There is a clever sly sort of way to work in a reference or an inside joke into written material, blurting it out like "I check her iPhone" is not the way to do it. (Also it makes the book dated, because it will be sooner or later, this just makes it sooner.)
First two pages there are SIX of them. SIX. "Wesley and Buttercup", The Princess Bride, "Harry and Sally", When Harry Met Sally, "Elizabeth Bennet and Mr. Darcy", Pride and Prejudice.
It got to the point I made a bookmark (reading on a Kindle) every time there was a reference/brand name. 30% in and at least 75 of them. 70% in and at least 145. Almost 200 (approximately as I got tired of counting) references by the end of the book. THAT IS NOT OKAY.
This style of writing makes my blood boil.
Some chapters had none, I loved those chapters very much, then one would be every other sentence making sure we know how cool and 'hip' (as my mother would say) that Brie and her friends were so that we knew they were from our time and could relate them. Sad to say, I couldn't.

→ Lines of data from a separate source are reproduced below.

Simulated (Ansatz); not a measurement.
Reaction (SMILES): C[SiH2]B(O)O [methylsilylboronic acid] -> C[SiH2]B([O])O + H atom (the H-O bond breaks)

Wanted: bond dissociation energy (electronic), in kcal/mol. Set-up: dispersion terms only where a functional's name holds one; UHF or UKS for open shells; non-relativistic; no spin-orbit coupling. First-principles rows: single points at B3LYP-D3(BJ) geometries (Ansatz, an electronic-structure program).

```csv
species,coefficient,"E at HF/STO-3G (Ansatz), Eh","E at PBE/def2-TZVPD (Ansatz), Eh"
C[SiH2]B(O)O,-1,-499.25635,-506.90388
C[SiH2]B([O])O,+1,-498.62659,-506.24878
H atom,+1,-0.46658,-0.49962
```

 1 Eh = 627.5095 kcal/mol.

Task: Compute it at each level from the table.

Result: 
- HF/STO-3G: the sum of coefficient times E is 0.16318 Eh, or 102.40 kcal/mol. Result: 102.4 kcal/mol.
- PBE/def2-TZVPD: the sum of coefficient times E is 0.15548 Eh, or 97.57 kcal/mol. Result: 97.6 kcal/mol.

I should mention how much it bothers me to see the use of words like 'epic'. Epic is not a word anyone should ever use. (I hate the way I’m going to explain this..) Think of the word “swag”. It's one of those things, if you use the word, you don't have it or in this case "It isn't [epic]". You're trying to [have swag] but you're failing to. It is not an 'epic party' if someone says it is. It just has to be. That's probably just preference, but that's my preference.
Also, your mom jokes aren't funny either. Well they are, but not when you try to use them. There is a level of lame that is okay, trust me I'm the lamest person I know, and even I don't find this okay. And I find a lot of lame things to be okay, in both the sense of being clever and enjoyable, but this was neither.
I do not find this sort of writing acceptable. Ever. To the point I don't know how this got printed. I'm sorry but I just don't get it.
I found them… annoying.
Brie is 15 and so naive to the world. Having her first love dump her, she drops dead at the words "I don't love you." and everything spirals into darkness. She is FIFTEEN. Knows nothing of the world but 'knows' that he is the only thing she will ever want and love. To the point her heart breaks. After they had only been dating for 11 months, in high school, at the age of 15. That isn't love, that is… childish.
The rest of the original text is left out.